A north Omaha shopping hub that in its heyday brimmed with high-profile retailers, such as Hested’s department store and the city’s biggest bowling alley, is being resuscitated.
So far about $18 million has been pumped into the sprawling Ames Plaza site near 56th Street and Ames Avenue in a redevelopment effort led by Omaha’s White Lotus Group.
In all, some 130,000 square feet in two structures have been revamped, and a brand new 12-unit row house project was added to the mix.
Before, much of the space on the 14-acre retail site that dates back 60 years had been condemned, vacant or underused.
“It was really kind of forgotten,” said White Lotus spokeswoman Delaney Nelson. “So to take that first phase and run with it, bring it into that second chapter of life, was pretty exciting.”
Here’s how the phases unfolded:
White Lotus bought the main retail structure, an indoor mall built in 1959, around 2012. Its 83,000 square feet underwent a $10 million makeover and today are home to Planet Fitness, a self-storage company and offices for Heartland Workforce Solutions, which employs about 50 people and helps thousands.
Housing in the form of the $2 million rental row house project was built — and opened last year — on idle land just north of that mall and along Fowler Avenue.
The residential component was financially assisted by federal low-income housing tax credits. The City of Omaha has directed a total of $1.15 million in tax-increment financing for the other parts.
Today, tenants are filling the third phase — the former 44,000-square-foot Ames Bowling Center structure that underwent a $5.7 million face-lift and renovation into what is now called the Ames Innovation Center.
Earlier this month, ResCare Workforce Services unveiled its new headquarters inside that space. The state contractor that helps match job seekers with employers moved its 45-person workforce from 72nd and Grover Streets to a 16,000-square-foot spot in the former bowling center, said project director Brenda Weiland.
Also in that building is a new state driver’s licensing office. White Lotus is negotiating with two other businesses to fill the structure’s remaining bays and expects those to add about 45 workers.
There are a couple of smaller buildings in the Ames Plaza area not owned by White Lotus that aren’t part of its redevelopment effort.
While tenants so far attracted to the redevelopment site aren’t high-tech job magnets, Nelson said the current lineup has drawn lots of foot traffic and provides easy access to workforce services needed in the north Omaha area.
Take Mack Johnson, 34, who was recently at the ResCare center attending a workshop oninterviewing for jobs. He then spent time in the computer lab reviewing employment possibilities.
Johnson, a former cashier looking for a maintenance position in a university setting, said he was excited about ResCare’s 56th and Ames spot.

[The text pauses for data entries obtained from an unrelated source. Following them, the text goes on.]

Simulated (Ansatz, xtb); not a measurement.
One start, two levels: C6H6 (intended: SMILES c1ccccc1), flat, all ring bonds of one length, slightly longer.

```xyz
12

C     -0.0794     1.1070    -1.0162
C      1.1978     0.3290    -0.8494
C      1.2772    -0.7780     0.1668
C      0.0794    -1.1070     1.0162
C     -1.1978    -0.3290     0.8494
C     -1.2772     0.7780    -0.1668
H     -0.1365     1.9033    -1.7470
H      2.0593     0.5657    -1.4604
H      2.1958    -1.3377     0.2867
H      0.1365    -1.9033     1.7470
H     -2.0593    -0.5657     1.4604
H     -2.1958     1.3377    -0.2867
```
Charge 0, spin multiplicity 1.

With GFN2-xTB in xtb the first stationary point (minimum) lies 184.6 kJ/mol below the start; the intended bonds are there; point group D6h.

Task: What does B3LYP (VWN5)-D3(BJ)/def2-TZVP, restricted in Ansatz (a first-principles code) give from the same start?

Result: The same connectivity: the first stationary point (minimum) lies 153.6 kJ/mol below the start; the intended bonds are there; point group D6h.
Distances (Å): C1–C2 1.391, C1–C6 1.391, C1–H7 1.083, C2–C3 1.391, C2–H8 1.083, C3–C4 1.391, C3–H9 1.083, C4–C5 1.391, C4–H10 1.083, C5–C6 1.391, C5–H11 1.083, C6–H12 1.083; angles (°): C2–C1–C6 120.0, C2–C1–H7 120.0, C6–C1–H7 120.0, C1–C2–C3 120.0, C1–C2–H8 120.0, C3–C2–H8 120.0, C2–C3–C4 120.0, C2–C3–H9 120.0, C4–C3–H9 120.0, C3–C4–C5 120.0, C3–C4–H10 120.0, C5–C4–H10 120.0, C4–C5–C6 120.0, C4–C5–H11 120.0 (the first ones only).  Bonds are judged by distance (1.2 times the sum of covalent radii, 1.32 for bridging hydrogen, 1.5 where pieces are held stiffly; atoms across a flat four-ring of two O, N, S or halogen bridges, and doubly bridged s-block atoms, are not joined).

“It’s way more convenient, easier to find and I only have to catch one bus to get here.”
The developer earlier held meetings to ask area residents what they wanted and didn’t want at the hub. For the White Lotus team, whose recent projects include the redevelopment of the iconic Mister C’s site, it was especially satisfying to help revive an area with a storied past, Nelson said.
The Ames Plaza site so intrigued Adam Fletcher Sasse, a former north Omahan who now lives in Washington state, that he recently researched its past prominence as a pioneer of north Omaha shopping centers.
“Developers anticipated northwest Omaha would grow quickly, and they wanted a shopping center with local and national stores there,” Sasse wrote in a history of the area. “There were 600 parking stalls, massive signage throughout the area, and going to Ames Plaza felt like an arrival.”
Of four main buildings, the largest housed Hested’s. The bowling center, which closed in 1992, was in the second biggest structure and at its peak had 50 lanes, accommodated 5,000 bowlers a year and was open around the clock.
A bank occupied the third building and a supermarket filled the fourth.
Among other past tenants of the plaza were a Brandeis, Toy Palace, Haney Shoe Store, Northwest Fabrics, a discothèque and a flea market.
Sasse tracks the downfall of Ames Plaza to the 1982 shuttering of the Hested’s anchor, which was followed by other closures. “It really hurt the mall,” he said.
He thinks the current redevelopment could use more private business investment that provides jobs to area residents, but applauds the state-supported service providers.
Said Nelson: “There are other opportunities all along that Ames corridor that are exciting to us and that we are looking at as well.”